2015 GSA Annual Meeting in Baltimore, Maryland, USA (1-4 November 2015)

Paper No. 40-11
Presentation Time: 9:00 AM-5:30 PM

PELAGIC DYNAMICS IN A STABLE, WARM CLIMATE STATE: INSIGHTS FROM THE MIDDLE EOCENE


ABSTRACT WITHDRAWN
Extreme climate events of the Cenozoic (e.g. PETM, EECO, E/O-boundary) have been linked to extinctions, radiations, biotic turnovers, and abundance changes in marine and terrestrial settings. However, relatively little effort has gone into characterizing short-and long-term ecosystem variability during the in-between times making it surprisingly difficult to say how unusual these changes are relative to background ecosystem dynamics. As such, resolved baselines of ecosystem dynamics are critically needed, particularly in stable (and warm) climate states of the Early Cenozoic and in deeper time intervals.

Here we present high resolution biogenic opal and carbonate accumulation records documenting pelagic ecosystem dynamics during a relative stable 2 Myr interval of the middle Eocene (~42-44 Ma; North Atlantic IODP Site U1408; 41°26.30’N 49°47.15’W, ~3022 m; 32°N paleolatitude). Two primary factors affect each record: the standing population size and flux of biomineralizing taxa to the deep sea (silica: primarily radiolarians and diatoms; carbonate: primarily nannoplankton and planktic foraminifera) and sedimentary preservation potential. In our records, biogenic carbonate and opal accumulation rates are tracking obliquity-dominated cyclicity as expressed in the complementary high-resolution (~2 kyr) benthic and bulk stable isotope (δ13C/δ18O) records, but are anti-correlated. Biogenic opal variability is dampened as compared to the carbonate record, suggesting a stronger response of marine calcifiers to the regional expression of orbital forcing.
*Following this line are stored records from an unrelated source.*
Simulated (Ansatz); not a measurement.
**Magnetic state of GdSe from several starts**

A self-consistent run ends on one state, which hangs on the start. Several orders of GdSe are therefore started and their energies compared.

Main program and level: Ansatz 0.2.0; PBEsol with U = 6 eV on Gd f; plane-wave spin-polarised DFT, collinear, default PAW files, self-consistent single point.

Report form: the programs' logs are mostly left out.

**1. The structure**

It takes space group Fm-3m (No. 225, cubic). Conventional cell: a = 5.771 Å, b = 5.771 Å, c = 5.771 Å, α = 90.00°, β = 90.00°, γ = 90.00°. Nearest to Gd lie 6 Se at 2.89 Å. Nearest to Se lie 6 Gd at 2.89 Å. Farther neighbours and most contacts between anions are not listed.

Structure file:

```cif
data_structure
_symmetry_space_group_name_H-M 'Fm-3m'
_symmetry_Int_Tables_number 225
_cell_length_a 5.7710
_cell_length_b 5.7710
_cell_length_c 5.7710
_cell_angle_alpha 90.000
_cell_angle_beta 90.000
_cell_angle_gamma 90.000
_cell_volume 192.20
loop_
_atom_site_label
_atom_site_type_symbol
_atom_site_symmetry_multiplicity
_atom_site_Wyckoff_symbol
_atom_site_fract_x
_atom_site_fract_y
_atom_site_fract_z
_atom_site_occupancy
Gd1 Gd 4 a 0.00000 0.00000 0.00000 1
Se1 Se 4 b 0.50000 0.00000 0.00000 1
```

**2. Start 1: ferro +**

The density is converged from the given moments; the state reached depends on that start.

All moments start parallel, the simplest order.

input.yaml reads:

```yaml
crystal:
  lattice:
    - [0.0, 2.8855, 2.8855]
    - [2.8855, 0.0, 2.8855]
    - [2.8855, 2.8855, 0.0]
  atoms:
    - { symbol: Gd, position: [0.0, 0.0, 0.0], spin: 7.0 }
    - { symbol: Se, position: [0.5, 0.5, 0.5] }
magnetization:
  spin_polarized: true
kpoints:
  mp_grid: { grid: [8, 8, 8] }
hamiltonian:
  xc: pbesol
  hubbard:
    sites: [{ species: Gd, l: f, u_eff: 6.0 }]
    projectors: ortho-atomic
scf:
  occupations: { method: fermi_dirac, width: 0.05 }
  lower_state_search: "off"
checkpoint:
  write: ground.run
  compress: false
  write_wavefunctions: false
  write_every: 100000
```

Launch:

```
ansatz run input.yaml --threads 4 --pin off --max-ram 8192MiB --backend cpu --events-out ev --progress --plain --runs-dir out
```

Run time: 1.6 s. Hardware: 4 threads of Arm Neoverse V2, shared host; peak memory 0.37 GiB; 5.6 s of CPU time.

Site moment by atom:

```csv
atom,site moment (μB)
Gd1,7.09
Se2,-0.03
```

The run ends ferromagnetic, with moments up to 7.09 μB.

On the long-term, we observe an increase in the calcifier/silicifier ratio in relation to long-term bottom water cooling (~0.6 ‰ δ18O-equivalent) leading towards the Carbonate Accumulation Event 3 (CAE-3). Similar long-term patterns in biogenic sedimentation are observed in published opal-dominated Equatorial Pacific records suggesting a certain degree of homogeneity in global pelagic dynamics during background conditions, in contrast to the geographic heterogeneity of ecological change often observed during extreme events.